There has never been a time when a Test match between South Africa and New Zealand was irrelevant. The nearest it has ever come was in 1999 when the two great rivals were forced to play off for third place at the Rugby World Cup.
After being humbled by the French at Twickenham four days previously, the All Blacks played like zombies at the Millennium Stadium.
The Springboks had an extra day to recover, as well as the knowledge that it had taken a bizarre Stephen Larkham drop goal in extra time to oust the defending champions. As a result, they had more to play for and a single moment of Breyton Paulse brilliance proved to be the difference between the sides.
Fast forward to 2014 and the All Blacks have wrapped up their third successive Rugby Championship; all they have left to play for is that ever-expanding record run without defeat. Ellis Park on Saturday will be their biggest challenge since … well, since they last faced South Africa, a month ago in Wellington.

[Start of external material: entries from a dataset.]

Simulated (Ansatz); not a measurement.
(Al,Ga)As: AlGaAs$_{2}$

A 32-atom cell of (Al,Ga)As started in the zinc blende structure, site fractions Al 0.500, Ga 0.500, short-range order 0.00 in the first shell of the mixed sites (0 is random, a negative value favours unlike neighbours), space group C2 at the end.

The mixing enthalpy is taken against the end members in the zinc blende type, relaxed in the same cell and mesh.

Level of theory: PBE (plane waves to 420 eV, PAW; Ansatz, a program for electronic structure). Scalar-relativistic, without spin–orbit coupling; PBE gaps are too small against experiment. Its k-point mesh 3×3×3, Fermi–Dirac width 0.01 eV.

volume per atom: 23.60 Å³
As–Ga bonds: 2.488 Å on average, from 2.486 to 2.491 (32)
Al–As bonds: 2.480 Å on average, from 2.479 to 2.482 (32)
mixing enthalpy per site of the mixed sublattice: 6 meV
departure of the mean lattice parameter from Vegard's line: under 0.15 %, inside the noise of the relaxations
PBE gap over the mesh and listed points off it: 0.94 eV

The nature of a rivalry is that each participant needs to win now and again. To put it into context, Roger Federer needed Novak Djokovic and Rafael Nadal to prove his greatness. Without them he would have been a colossus who was never tested, thereby forever casting doubt on his true worth.
We have reached the stage where the Springboks need to beat the All Blacks for the sake of the rivalry as much as for the ongoing wellbeing of Heyneke Meyer’s team. In the 22 years since South Africa emerged from international isolation, they have played New Zealand 51 times. They have won just 14 of those games and drawn one.
In other words, the All Blacks win slightly more than three Tests to every game they lose against the Springboks.
The recent trend is even worse. Since Ricky Januarie’s famous chip and chase try in Hamilton in 2009, South Africa has had but one win in 10 starts, and that was in Port Elizabeth in 2011 against an All Black side shorn of the bulk of its World Cup participants. Not so much Federer/Nadal then, as Goliath/David.
Straws are being clutched at. Last year’s game at the same Ellis Park venue was “one of the finest Tests ever played”: South Africa lost 38-27. This year’s Wellington Test was “desperately close”: South Africa lost 14-10.
And, although the scoreline might have been close, the stats are extraordinarily one-sided. The All Blacks carried the ball twice as often as the Boks (162-80). They gained twice as much ground (611m to 282m) and were asked to make half as many tackles (75-155).
In the circumstances, it is little short of miraculous that the Boks came so close to winning. It tells the story of a team that has learned to play without the ball. More than that, in fact, a team that regards possession as a liability.
We have reached a tipping point and it must be acknowledged that stopping the opposition playing is an effective method 90% of the time, but to beat the best side in the world it is not enough.
Inevitably, the protean efforts of the last quarter against Australia last week have ignited fresh optimism. But the first hour of endeavour has to be properly analysed. For the first time in the campaign, the Boks took the ball through many phases on a regular basis. That is to say, they minimised the propensity to kick a good ball away.
But in all that time they managed one (unconverted) pushover try and a penalty and trailed 10-8 against a desperately average Wallaby outfit.
The official reason that things subsequently improved is that the Boks were the better-conditioned side, with a superior bench that was able to reap the rewards of the attrition that had gone before.
Maybe that is to give too much credit to the thud and blunder of the first hour, however.
Maybe the game changed with one cerebral moment, when Pat Lambie recognised that phase play had exhausted its possibilities and that what was really needed was a drop goal.
That simple strike from Lambie’s boot gave the Boks the lead at 11-10 and changed the whole dynamic of the match. Now it was the Wallabies who were forced to play catch up and cracks in the defence inevitably opened.
It is intriguing, then, that Meyer has largely ignored that last quarter in his selection for this week.
Handré Pollard remains at flyhalf, although it is likely that Lambie will get more game time than he did at Newlands, perhaps as much as half an hour.
Bismarck du Plessis is “rotated” into the front row, but it is clear that his unexpected demotion has had the required galvanising effect on the hooker.
Less praiseworthy is the decision to wait until Saturday morning for Duane Vermeulen to prove his fitness. The Stormers’ eighth man has had a monumental season and deserves a rest.
Patching him up to play against the All Blacks in a dead rubber is counterproductive.
The coach should have bitten the bullet, selected Schalk Burger at eight and dealt with the consequences.
Suggesting, as some have, that the All Blacks could be put off their stride wondering who they will face on the day is so much psychological claptrap. They have not reached Olympian heights by worrying about the selection issues of their opponents.